This is a short post in response to a reader question on our last post.
What is the difference between the project life cycle and the project management life cycle?
Project Life Cycle
- The project life cycle (which we prefer to call project life span) is a span of time from the project start to the end.
- In the SUKAD CAM2P™ model, the project life span covers the whole project from the idea statement to project closure.
- For most projects, this life span is divided into phases / stages. Each phase has a purpose, like a design phase, a feasibility phase, implementation phase, testing phase, etc.
- These phases could have different names based on the organization and industry.
The following is an image of the standard SUKAD CAM2P™ model.
Project Management Life Cycle
Project management life cycle is a term that is not used often and it can be confusing.
- Some practitioners use the term to mean the same thing as project life cycle; what we explained above.
- Others use it to refer to the project management processes that repeat in every phase … if you are familiar with the PMBOK Guide from PMI, the project management life cycle could be the same thing as the PMBOK® Guide process groups (initiating, Planning, Executing, Monitoring & Controlling, and closing). These processes repeat in every phase of the project life cycle.

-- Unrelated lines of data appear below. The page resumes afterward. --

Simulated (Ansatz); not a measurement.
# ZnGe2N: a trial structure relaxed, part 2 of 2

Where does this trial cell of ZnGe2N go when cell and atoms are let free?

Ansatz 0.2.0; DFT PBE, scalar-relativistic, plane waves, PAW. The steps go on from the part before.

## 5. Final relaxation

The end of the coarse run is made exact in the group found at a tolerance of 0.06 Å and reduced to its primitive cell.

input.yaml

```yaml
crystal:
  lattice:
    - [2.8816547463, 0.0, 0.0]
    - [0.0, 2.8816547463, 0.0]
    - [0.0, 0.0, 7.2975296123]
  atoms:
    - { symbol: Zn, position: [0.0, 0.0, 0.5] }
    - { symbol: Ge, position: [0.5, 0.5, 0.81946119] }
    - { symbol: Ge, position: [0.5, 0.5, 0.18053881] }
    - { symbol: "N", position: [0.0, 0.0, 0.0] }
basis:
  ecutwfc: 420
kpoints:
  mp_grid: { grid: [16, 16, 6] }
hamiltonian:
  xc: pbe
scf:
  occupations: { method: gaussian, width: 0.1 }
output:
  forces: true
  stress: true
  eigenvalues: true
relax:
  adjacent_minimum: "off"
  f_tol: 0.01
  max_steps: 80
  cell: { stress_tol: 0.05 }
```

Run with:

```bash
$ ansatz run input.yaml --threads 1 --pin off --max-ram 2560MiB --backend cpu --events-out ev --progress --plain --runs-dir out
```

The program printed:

- These process groups are derived from the quality cycle of Plan-Do-Check-Act.
Hope this answer the reader’s question.
On a LinkedIn Group a reader posted this comment/question: “Is there actually a difference or is it just a different name for the same PM Process and Life Cycle.”
There are many articles, references, and even methodologies that uses PM Process (PMBOK Process Groups) as the stages of a project life span (cycle). This is not correct.
It is acceptable for organizations to name their project phases similar names to the process groups (Initiation, Planning, …) as long as they understand the difference between initiation as a set of processes that repeat in every phase … and … initiation as a phase or time span on the project life span.
The problem is – many project managers and personnel (even organizations) confuse the two.